HITCHED NICHE: Wedding pros say ‘I do’ to Las Vegas at Convention Center trade show
It’s hard to imagine a better location for a wedding industry trade show than the Wedding Capital of the World.
After all, everybody loves coming to Las Vegas, whether or not they have marriage on their minds.
That’s what organizers of the Wedding MBA show discovered when they made the decision to move it here, from Phoenix, in the convention’s early years.
“It was a real game-changer for us,” says Shannon Underwood, conference director of Wedding MBA (Merchants Business Academy). The move “helped boost attendance, and people were really excited to visit Las Vegas.”
Now in its 14th year, Wedding MBA returns to the Las Vegas Convention Center Oct. 14-16, 2019, for its biggest show yet. Organizers expect to draw 5,500 wedding professionals — planners, florists, caterers, officiants, photographers and so on —to the convention’s 175 exhibits and 150 educational seminars with topics that run the gamut, from dealing with burnout to marketing to millennials.
Billed as the world’s largest conference for wedding pros — and generating an estimated economic impact of approximately $8.9 million for Southern Nevada — the show focuses on the business side of the industry.
“Really talented wedding professionals — everyone from cake bakers to florists —can be really good at their craft, but when it comes to actual business sense, sometimes they don’t make all the best decisions,” Underwood says. Wedding MBA is a place where they can hone those business skills.
Attendees also get to see the latest wedding technology and trends — from tables that glow from the inside out (thanks to LED lights) to virtual reality tools that let couples see exactly how their venues will look — and participate in that most vaunted of business-related activities: networking. The latter proves especially popular because, for an industry dedicated to bringing people together, the wedding biz can sometimes be lonely.
• Las Vegas is the Wedding Capital of the World with more weddings per capita than any other state.
• More than 1 out of every 25 marriage in the US took place in Clark County.
• Las Vegas brides, grooms and guests generated more than $2 billion in economic impact in 2017.
• In May 2019, Clark County issued its 20,000th same-sex marriage license.
Many wedding pros are solopreneurs or work only with a spouse. For them, the best part of Wedding MBA is “meeting other people and knowing they’re not alone,” Underwood says. “Developing those relationships is just huge.”

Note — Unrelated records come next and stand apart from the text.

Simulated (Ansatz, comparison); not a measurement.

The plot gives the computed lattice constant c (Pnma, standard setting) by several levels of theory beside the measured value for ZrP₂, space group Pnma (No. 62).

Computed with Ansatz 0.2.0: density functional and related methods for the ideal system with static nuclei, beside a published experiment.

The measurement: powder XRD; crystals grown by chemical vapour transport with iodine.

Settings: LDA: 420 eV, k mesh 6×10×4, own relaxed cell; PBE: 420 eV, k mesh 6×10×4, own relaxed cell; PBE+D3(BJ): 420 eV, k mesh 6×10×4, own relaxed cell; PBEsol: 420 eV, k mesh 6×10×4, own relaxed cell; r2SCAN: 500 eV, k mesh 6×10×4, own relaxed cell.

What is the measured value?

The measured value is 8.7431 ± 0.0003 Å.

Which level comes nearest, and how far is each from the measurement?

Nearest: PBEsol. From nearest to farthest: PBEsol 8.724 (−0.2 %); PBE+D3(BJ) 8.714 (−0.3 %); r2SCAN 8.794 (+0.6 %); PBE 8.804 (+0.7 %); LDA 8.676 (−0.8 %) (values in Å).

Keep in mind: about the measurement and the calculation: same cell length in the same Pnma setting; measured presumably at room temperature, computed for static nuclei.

That kind of support comes in handy when dealing with challenges that come in an ever-evolving industry. For example, the U.S. marriage rate has been declining. According to the Pew Research Center, half of Americans 18 and older were married in 2017, down 8 percentage points since 1990. In 1960, 72 percent of U.S. adults were married.
“We’re finding there are less total people getting married each year, and the numbers keep getting smaller,” Underwood says. “It’s a little more of a challenge finding those couples.” The good news is “there’s still couples out there spending a lot of money on their weddings,” she adds.
This year’s Wedding MBA attendees can get tips on finding those elusive pairs in seminars such as “True Detective: Clues to Detect More Wedding Couples.” Whatever challenges they face, wedding pros also get to be part of one of the most rewarding industries out there.
“You get to take part in the most important day of somebody’s life,” Underwood says. “It’s such an honor, such a gift, such an emotional and exciting time that sets them up for the rest of their marriage.”